Reporting

What Is Free Cash Flow?

Free cash flow (FCF) is the cash generated by a business after accounting for operating expenses and capital expenditure. It represents the cash available for distribution to shareholders, debt repayment, acquisitions, or reinvestment. FCF is considered one of the most important financial metrics because it is difficult to manipulate.

Formula

FCF = Operating Cash Flow - Capital Expenditure

In Depth

Free cash flow strips away accounting conventions to reveal the true cash-generating power of a business. While earnings can be influenced by depreciation policies, revenue recognition choices, and accrual timing, free cash flow measures the actual cash a company produces — making it a favourite metric of sophisticated investors and analysts.

The most common formula is: FCF = Operating Cash Flow - Capital Expenditure. Some analysts use: FCF = Net Income + Depreciation & Amortisation - Changes in Working Capital - CapEx. Both should yield similar results.

FCF can be further categorised. Free Cash Flow to Firm (FCFF) is cash available to all capital providers (equity and debt holders). Free Cash Flow to Equity (FCFE) deducts debt repayments and interest, showing cash available specifically to equity holders.

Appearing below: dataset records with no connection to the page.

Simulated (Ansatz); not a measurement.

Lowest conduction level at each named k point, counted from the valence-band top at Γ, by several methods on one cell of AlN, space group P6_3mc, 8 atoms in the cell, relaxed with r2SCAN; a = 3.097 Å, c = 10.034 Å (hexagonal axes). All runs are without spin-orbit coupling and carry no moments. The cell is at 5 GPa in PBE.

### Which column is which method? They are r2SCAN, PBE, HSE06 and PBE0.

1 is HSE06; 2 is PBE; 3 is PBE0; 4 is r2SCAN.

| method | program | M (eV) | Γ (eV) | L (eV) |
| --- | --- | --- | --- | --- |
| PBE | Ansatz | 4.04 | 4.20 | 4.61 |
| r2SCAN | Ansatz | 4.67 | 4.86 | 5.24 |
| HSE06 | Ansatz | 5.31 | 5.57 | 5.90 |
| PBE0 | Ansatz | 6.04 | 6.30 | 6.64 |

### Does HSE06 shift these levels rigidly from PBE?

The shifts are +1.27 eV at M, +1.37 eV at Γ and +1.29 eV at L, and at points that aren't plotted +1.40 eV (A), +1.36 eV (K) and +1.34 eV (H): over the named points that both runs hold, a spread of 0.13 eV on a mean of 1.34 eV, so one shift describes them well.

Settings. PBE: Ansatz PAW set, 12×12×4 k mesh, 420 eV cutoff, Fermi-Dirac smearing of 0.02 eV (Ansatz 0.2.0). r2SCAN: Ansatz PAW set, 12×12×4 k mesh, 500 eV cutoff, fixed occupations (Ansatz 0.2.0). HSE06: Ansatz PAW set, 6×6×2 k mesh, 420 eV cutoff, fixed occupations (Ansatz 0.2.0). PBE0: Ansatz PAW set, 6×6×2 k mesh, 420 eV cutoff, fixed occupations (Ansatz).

For FP&A teams, FCF forecasting is essential for several reasons. It determines how much cash is available for dividends, share buybacks, or reinvestment. It informs borrowing needs — negative FCF periods require external funding. It is the basis for DCF (Discounted Cash Flow) valuations, which are the gold standard for intrinsic value assessment.

FCF conversion — the ratio of FCF to net income — measures the quality of earnings. A company with consistently high FCF conversion (above 80-90%) is generating real cash from its reported profits. Low FCF conversion may indicate aggressive accounting, excessive CapEx requirements, or working capital inefficiency.

For UK companies, FCF should be assessed after accounting for corporation tax payments, VAT settlements, and any other mandatory cash outflows specific to the UK regulatory environment.

Real-World Example

A UK software company reports £2.5M operating cash flow and £800K CapEx (primarily capitalised development costs), yielding £1.7M free cash flow. Net income is £1.4M, so FCF conversion is 121% — strong, indicating that non-cash charges and working capital movements are generating more cash than the accounting profit suggests. The board uses the FCF to fund a £500K special dividend and retain £1.2M for growth.